NPR has an excerpt up of Notes From No Man's Land by Eula Biss. What's really interesting is that she writes eloquently about the history of telephone poles and then, slowly, builds to their use in lynchings. Here's a bit:
Lynching, the first scholar of the subject determined, is an American invention. Lynching from bridges, from arches, from trees standing alone in fields, from trees in front of the county courthouse, from trees used as public billboards, from trees barely able to support the weight of a man, from telephone poles, from streetlamps, and from poles erected solely for that purpose. From the middle of the nineteenth century to the middle of the twentieth century, black men were lynched for crimes real and imagined, for whistles, for rumors, for "disputing with a white man," for "unpopularity," for "asking a white woman in marriage," for "peeping in a window."
The children's game of telephone depends on the fact that a message passed quietly from one ear to another to another will get distorted at some point along the line.
Notes was already on my radar as a must read and now I am doing my level best to hold off until the summer before I buy a copy. This is exactly the sort of history that so impresses me - the way ordinary things are juxtaposed with drama in a way that is wholly unexpected. Sarah Vowell often does this with humor, It seems that Bliss does it with great empathy. Can't wait.
This collection is just another reminder of why I follow the releases of Graywolf Press so closely. Last year I raved (more than once) about Terese Svoboda's Black Glasses Like Clark Kent, a combination of military history, family memoir and meditation on research methods that blew me away. It's one of the more quietly intense and "searching" titles I've read in ages. Svoboda asks questions that no one else has asked and the reader becomes just as consumed with finding answers as she did. I loved it.

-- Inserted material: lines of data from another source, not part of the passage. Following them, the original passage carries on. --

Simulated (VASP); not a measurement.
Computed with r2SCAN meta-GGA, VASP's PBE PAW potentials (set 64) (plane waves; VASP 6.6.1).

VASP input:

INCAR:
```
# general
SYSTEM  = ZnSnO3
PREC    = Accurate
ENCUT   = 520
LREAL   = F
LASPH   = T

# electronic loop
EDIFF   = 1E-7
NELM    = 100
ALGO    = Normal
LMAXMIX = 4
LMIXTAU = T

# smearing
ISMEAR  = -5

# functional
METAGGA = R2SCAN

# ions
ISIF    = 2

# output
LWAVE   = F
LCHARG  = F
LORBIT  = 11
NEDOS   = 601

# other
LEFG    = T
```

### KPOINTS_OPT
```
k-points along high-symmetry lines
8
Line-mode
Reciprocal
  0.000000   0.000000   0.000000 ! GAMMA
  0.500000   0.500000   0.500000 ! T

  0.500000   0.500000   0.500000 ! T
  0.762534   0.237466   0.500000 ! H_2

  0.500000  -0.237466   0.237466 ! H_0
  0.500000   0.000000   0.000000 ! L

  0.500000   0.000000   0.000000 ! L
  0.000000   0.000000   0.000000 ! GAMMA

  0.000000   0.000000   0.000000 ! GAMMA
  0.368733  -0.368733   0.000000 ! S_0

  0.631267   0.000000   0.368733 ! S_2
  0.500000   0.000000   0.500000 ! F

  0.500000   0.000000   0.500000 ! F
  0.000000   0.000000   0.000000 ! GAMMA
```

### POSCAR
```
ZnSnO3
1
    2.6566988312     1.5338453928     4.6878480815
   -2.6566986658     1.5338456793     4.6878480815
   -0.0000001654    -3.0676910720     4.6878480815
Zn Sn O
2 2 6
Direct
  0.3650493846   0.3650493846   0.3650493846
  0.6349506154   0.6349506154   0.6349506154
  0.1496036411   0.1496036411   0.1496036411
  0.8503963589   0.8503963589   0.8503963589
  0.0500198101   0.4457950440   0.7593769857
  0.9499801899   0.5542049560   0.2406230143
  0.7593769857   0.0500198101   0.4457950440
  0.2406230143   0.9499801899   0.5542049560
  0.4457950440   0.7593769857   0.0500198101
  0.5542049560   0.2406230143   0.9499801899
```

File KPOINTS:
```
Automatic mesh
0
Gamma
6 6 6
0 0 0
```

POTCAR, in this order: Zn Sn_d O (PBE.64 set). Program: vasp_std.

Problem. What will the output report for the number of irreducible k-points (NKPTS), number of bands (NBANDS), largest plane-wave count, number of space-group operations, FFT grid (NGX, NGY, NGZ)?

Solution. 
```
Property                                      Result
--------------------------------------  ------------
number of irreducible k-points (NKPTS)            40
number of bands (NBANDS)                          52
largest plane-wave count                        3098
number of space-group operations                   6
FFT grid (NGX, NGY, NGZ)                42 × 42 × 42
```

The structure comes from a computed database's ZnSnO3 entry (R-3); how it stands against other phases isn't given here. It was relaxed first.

I recently finished another Graywolf title, The Next Rodeo by William Kittredge's about growing up in eastern Oregon and his own changing views of the west. This one started slow for me and honestly I wasn't sure that I would like it. But Kittredge is so unsparing of his own feelings - so determined to admit how his view of the land was wrong and how the way the people he loved damaged it because they thought they could - they thought they were doing the right thing to tame it - he just pulled me in. It's odd because he's not a big apologist; he's not asking for forgiveness and he's certainly not throwing his rancher father or grandfather under the bus in the name of political correctness. But he does say that the long held myths of the west have so corrupted our vision of it that we destroy it because we believe the stories even in the face of an overwhelmingly damaged reality. I found myself turning down the corners of one page after another (bad habit) and thinking, remember this - remember this - remember this.
He made me think of Florida and Alaska; of so many people who cling to what they know are lies just so they don't have to face the truth. The Everglades will survive, the river will survive, the beaches will survive, the wolves and the polar bears and the Porcupine Caribou herd and on and on and on. They will all be there tomorrow because they were there yesterday. If we say if often enough then it will come true, right?
There were orange groves in my hometown when I was growing up and whales offshore and beaches as far as the eye could see. They were all there once; if I close my eyes I can see them still. As long as I keep my eyes closed, they are there forever.
Graywolf Press you break my heart with your books, but man how much I love you.








April 1
2009
08:38 AM
Colleen, I want to thank you for this post. I'm always on the lookout for sensitive writing about race relations, as that's a central topic of my WIP. I read and then emailed the NPR link to my daughter, a senior at Macalester College in St. Paul. She took a course in publishing from an editor at Graywolf (and the editor of Biss's book!) last semester, so she's familiar with the collection. She sent me a link to another essay from the collection, this time on the Believer website: http://www.believermag.com/issues/200802/?read=article_biss
If anything, I think this essay is even better than the telephone pole essay, which is saying a lot. She's a marvelous writer and I can't wait to buy her book. Hooray for publishers like Graywolf!